If you’ve ever watched dust-motes dancing in a sunbeam then you’ve observed Brownian motion. It is the jerky, fluttering motion of particles in fluids such as air or water. The botanist Robert Brown first described the motion in detail. He demonstrated that it was not caused by some living organism, but was never able to determine its cause. That answer came from Albert Einstein, who proved that Brownian motion was due to molecules of the fluid colliding with the Brownian particle. Brownian motion was definitive proof of the atomic theory of matter. Even though we couldn’t (at that time) see the atoms which make up matter, we could see the effect of their existence.
What does all this have to do with black holes? Well it turns out black holes also undergo Brownian motion, and astronomers can use that fact to their advantage.
Within most galaxies is a supermassive black hole. These typically have a mass a hundred thousand to a billion times larger than our sun. They reside in the center of the galaxy, surrounded by a dense cluster of stars. Just as a dust-mote is knocked about by the tiny atoms surrounding it, the black hole is knocked about by the (relatively) tiny stars surrounding it. Obviously we can’t observe this motion in real time, but its effect is clearly measurable.

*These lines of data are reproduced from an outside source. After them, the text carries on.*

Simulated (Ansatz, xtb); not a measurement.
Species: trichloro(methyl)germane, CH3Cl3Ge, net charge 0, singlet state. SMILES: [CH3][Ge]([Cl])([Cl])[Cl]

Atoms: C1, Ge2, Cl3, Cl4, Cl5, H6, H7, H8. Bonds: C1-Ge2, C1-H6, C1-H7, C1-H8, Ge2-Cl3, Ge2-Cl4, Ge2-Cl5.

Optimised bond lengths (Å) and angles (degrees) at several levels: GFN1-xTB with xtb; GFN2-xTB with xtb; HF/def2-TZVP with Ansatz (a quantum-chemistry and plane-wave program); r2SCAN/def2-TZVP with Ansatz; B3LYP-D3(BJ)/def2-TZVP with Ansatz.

There is an important difference between dust-motes and black holes. For traditional Brownian motion, the atoms move very much like billiard balls. An atom moves freely through space until it collides with the dust-mote, the collision happens very quickly, and then the atom moves freely again. But stars surrounding a black hole do not interact like billiard balls. For stars and black holes, the interaction varies depending on how close a star is to the black hole. This means that while the billiard-ball type model for Brownian motion can be used to model stars and black holes, you also have to take into account how the black hole’s gravity affects the distribution of stars in the first place.
Typically, the Brownian motion of a black hole has been modeled by starting with a galaxy of stars in an equilibrium state, then adding the black hole to the model to see what happens. But fellow RIT faculty David Merritt and his team modeled a galaxy of stars in equilibrium with the central black hole from the beginning. What they were able to show was that this new approach makes a significant difference in your predicted outcomes. Essentially, the presence of the black hole means that closer stars have more kinetic energy on average than more distant stars, and these closer stars in turn create most of the Brownian motion of the black hole.
The reason this matters is that Brownian motion can be used to determine the mass of the black hole in the center of our Milky Way galaxy. Measure the distribution of stellar speeds near the center of our galaxy and you can determine the mass of the central black hole. Merritt and co. determined the mass of our galactic black hole to be about 1.2 million solar masses. Pretty big, but smaller than older measurements which gave a value of about 3 million solar masses.
All this from treating a huge black hole as a cosmic speck of dust.